Thanks, as always, to everyone who suggested songs. It took days to get through them all, and make a final selection…


A quick explanation for new readers (hi there!): my Tuesday Ten series has been running since March 2007, and each month features at least ten new songs you should hear – and in between those monthly posts, I feature songs on a variety of subjects, with some of the songs featured coming from suggestion threads on Facebook.

Feel free to get involved with these – the more the merrier, and the breadth of suggestions that I get continues to astound me. Otherwise, as usual, if you’ve got something you want me to hear, something I should be writing about, or even a gig I should be attending, e-mail me or drop me a line on Facebook (details below).


/SFW/NSFW


/Halestorm
/Do Not Disturb
/Vicious


While the subtext of this song is absolutely clear, this is technically safe for work. Even though it suggests having no-strings sex in various places, hints at threesomes being better, hidden tattoos, but as there is no swearing and it isn’t particularly explicit…

I’m not enormously familiar with Halestorm – a few bangers like Mayhem aside – but this slower-paced track is a lot of fun, particularly coupled with the video, which is riffing on both Hammer Horror and the Rocky Horror Picture Show, with Lizzy Hale in particular having a ball in it.


/Queens of the Stone Age
/Go With The Flow
/Songs for the Deaf


Queens of the Stone Age are the band of recent times that stuck closest to the age-old rock mantra of “Sex, Drugs and Rock’n’roll”. Many of their greatest songs are about sex or drugs, or both, and they’ve long rocked harder than any of their peers. So naturally, them featuring this week was a given, and this song is a more subtle one than some of the others featured, for sure.

Go With The Flow isn’t, at first glance, a particularly filthy song: a song about post-relationship breakdown and self-destruction, but Josh Homme’s plaintive delivery, the dirty rhythm that inspires something in pretty much everyone, oh, and the less-than-subtle video by London collective Shynola, that uses a red, white and black palette and as many sexual metaphors and imagery that they can cram in within three or so minutes.


/Missy Elliot
/Work It
/Under Construction


Missy and Timbaland working together at their peak were basically untouchable: with killer single after killer single, and a distinct sense of fun and playfulness flows through that era of singles either side of the millennium. One of the best, and cheekiest, is the marvellous, old-school flow of Work It, which manages to sound both futuristic and retro at the same time.

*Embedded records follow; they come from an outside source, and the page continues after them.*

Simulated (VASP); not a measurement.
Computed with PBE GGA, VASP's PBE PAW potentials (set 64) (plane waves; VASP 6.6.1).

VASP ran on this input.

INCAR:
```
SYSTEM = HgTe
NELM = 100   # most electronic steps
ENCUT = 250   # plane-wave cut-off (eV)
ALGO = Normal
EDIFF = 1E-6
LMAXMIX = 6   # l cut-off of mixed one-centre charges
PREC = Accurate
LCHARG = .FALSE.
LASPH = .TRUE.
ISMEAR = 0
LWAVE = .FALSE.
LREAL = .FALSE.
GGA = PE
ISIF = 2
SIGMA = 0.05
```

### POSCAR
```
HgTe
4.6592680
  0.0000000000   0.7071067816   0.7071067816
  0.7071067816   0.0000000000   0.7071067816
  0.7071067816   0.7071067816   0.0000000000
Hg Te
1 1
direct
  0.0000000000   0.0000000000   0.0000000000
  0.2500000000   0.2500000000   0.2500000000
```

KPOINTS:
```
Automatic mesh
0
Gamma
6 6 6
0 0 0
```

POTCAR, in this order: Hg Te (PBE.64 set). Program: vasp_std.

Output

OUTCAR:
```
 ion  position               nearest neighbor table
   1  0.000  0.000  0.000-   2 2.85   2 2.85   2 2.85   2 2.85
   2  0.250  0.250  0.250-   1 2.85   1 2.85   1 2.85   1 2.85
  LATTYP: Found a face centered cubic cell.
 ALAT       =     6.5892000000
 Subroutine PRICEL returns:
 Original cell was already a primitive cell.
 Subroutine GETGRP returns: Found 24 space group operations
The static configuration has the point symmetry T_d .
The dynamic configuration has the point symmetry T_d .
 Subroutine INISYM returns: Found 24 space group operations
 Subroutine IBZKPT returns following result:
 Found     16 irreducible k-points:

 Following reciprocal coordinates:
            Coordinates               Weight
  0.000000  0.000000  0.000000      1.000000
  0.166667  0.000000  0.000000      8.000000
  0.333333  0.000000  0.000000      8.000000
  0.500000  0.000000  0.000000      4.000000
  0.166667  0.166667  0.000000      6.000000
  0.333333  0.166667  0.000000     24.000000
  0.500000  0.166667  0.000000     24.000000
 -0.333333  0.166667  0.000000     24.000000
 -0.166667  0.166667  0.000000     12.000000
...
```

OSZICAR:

The song itself is Missy making a sexually suggestive song, proving that this doesn’t just need to be the preserve of male rappers, but makes hilarious use of innuendo (those elephant noises!) and slang to keep things safe for work – while leaving you in no doubt what she’s talking about. Did hip-hop ever sound so fun?


/Depeche Mode
/Sea of Sin (Tonal Mix)
/Violator (Deluxe)


A sign of the riches Depeche Mode found themselves with on their megahit Violator, is that the B-sides and odds and ends that were collected on the 2006 reissue of the album were, for the most part, easily good enough to have been on the album. One such track is the pulsating, sultry Sea of Sin, a song which is drenched in want, and Dave Gahan perhaps never sounded sexier than he did here, a voice wracked with desire.


/Deftones
/You’ve Seen The Butcher
/Diamond Eyes


I suspect my wife is far from alone in finding Chino Moreno’s vocal delivery on many of his songs to be filthy and sexy in equal measure, and there were arguably a number of songs that I could have included this week. You’ve Seen The Butcher growls and shakes with lust, a tale of an after-dark tryst where little seems to be said, as it doesn’t need to be. Chino’s voice soars and breaks, while the music crashes like waves and it sounds hot as hell.


/FKA Twigs
/Striptease
/EUSEXUA


Suggested by a couple of people this time around, the minimalist electronics of FKA Twigs very much has the feel of after-dark music – or in other words, the kind of music to soundtrack sex. As far as I can tell, Striptease is hardly the only song by FKA Twigs about sex and the act of sex, but there’s definitely something filthy about this song, as elements of striptease are used as apparent metaphors for intense, no-holds barred sex. The video is less obvious, and at points downright surreal…


/Micah P. Henson
/Take Off That Dress For Me
/Micah P. Hinson and the Pioneer Saboteurs


This Alt-folk artist appears to have had a turbulent life, at least before he immersed himself in making music, but this song just oozes sensuality, some feat when it’s just a man and a guitar. A plea for love and affection, even if just for one night, where a night of passion and release can make all the other troubles melt away, just for a short time. Probably the slightest song featured this week, but it certainly earned its place.


/My Bloody Valentine
/Soft As Snow (But Warm Inside)
/Isn’t Anything


There was always something sensual about My Bloody Valentine amid the noisy chaos – particularly on the glorious Loveless – but on the earlier, rawer material, things are a bit more explicit and easier to gauge. The opening track to their debut album is a perfect case in point: a song that is obviously about sex, and the act thereof, but broadly exists in metaphors and the guitars drone and sweep across the mix, and the drums tap out a harsh, unforgiving rhythm.


/Rammstein
/Dicke Titten
/Zeit


Not as filthy a song as it first appears: as is so often the way with R+ songs, it helps to be able to understand German, and particularly the nuance of the lyrics. If you just know the title, you might think the wurst (sorry). But the song is actually kinda sweet: from the point of view of an older man, past his prime and destined to live out his last years lonely, and the song is about what he’d really like: a larger breasted woman with which to live out his years.

The video is an absolute hoot: playing into the unexpected oompah-band sound that the song incorporates, it takes us into the mountains, complete with lederhosen, busty barmaids and alpine horns…


/Pulp
/Live Bed Show
/Different Class


We close off this week with one of the unsung songs on Different Class, that picks up the seedy edge that Jarvis Cocker was always so go at. This gentle, almost sixties-orchestral pop song is from the point of view of a bed, that once upon a time got a whole lot action on it (“the headboard banging in the night“), but nowadays sees little action at all. Indeed it switches from those bawdy descriptions of the past, to an examination of depression and loneliness that when you listen a bit closer, is desperately sad.